Get ready for S/4 Hana – it’s the new Y2K

There is an impending storm heading towards corporate IT, and the outlook doesn’t look sunny for cash-strapped, time-constrained IT departments. Just like in 1999 with Y2K, there is an absolute deadline – support for SAP ECC 6, the core component of SAP’s enterprise software platform, will end in 2025.

Then there is the upgrade. As Computer Weekly has found, moving to the next version of SAP, S/4 Hana, is not a simple upgrade. Yes, the technical stuff to get S/4 Hana running can be achieved in three months or so. But this is only viable in a greenfield installation. In the real world, businesses have accumulated vast amounts of enterprise software over time, intricately linked to enable business data to flow across these disparate systems in as seamless a fashion as possible. The people who originally implemented these highly complicated integrated systems are either well on their way to retirement, if they are in-house, or long gone, if the project was handled by a system integrator. And new IT staff are not exactly banging on the door with SAP skills.
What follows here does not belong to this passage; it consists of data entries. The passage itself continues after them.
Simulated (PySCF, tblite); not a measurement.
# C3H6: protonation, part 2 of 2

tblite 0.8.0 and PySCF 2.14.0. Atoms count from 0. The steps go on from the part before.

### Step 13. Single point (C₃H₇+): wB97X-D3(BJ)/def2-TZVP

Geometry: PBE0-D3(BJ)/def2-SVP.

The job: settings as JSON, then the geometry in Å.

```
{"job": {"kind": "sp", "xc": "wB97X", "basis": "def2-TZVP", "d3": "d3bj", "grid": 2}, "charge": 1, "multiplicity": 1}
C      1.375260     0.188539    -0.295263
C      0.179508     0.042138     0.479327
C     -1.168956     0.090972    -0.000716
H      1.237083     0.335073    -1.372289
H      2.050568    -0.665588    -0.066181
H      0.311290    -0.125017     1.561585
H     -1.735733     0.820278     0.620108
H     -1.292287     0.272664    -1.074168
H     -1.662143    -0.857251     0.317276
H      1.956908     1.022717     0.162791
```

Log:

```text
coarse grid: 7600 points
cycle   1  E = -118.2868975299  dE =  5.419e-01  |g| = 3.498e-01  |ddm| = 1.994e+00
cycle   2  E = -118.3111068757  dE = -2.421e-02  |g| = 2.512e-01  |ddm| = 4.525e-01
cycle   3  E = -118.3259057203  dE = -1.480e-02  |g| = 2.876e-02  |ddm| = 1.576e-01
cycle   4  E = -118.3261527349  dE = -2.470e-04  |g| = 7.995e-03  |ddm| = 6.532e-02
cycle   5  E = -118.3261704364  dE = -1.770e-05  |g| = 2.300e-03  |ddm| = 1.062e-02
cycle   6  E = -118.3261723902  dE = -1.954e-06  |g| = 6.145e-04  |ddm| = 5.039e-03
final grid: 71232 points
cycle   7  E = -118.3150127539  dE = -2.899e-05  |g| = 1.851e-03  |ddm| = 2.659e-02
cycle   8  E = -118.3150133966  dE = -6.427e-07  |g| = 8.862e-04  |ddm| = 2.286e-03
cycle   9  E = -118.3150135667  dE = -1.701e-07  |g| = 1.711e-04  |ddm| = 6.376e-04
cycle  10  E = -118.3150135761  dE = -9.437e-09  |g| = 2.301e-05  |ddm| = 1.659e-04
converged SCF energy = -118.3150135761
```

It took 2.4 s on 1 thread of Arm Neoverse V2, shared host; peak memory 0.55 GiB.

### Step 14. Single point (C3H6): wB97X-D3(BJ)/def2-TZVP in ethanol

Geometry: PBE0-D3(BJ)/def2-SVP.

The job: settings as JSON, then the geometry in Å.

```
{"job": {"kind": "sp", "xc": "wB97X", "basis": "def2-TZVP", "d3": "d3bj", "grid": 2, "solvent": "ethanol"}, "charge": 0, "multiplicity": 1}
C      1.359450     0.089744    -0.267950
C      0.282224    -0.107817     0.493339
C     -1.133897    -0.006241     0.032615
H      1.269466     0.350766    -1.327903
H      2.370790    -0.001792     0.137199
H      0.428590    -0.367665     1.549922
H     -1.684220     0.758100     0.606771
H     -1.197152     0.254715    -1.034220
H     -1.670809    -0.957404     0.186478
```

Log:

In fact, it is widely recognised that there is an S/4 Hana skills shortage and the younger generation of IT professionals simply do not find SAP sexy enough to invest the time and effort to learn it. In many ways, the SAP systems currently running businesses have become a kind of technical debt. The data that flows through these companies has become essential to keep the business running, yet few organisations have a sound understanding of these workflows, how the data flows between enterprise applications to support a business process.

Experts have forecast that most of the time in implementing S/4 Hana will be taken up by understanding and cataloguing these data flows. Some companies will opt for third-party maintenance to extend the life of their existing SAP system, while others will replace SAP with something else. But as businesses start building a digital core, irrespective of whether they deploy S/4 Hana or implement something entirely new, the preparatory work in understanding data flows will be an essential step to take.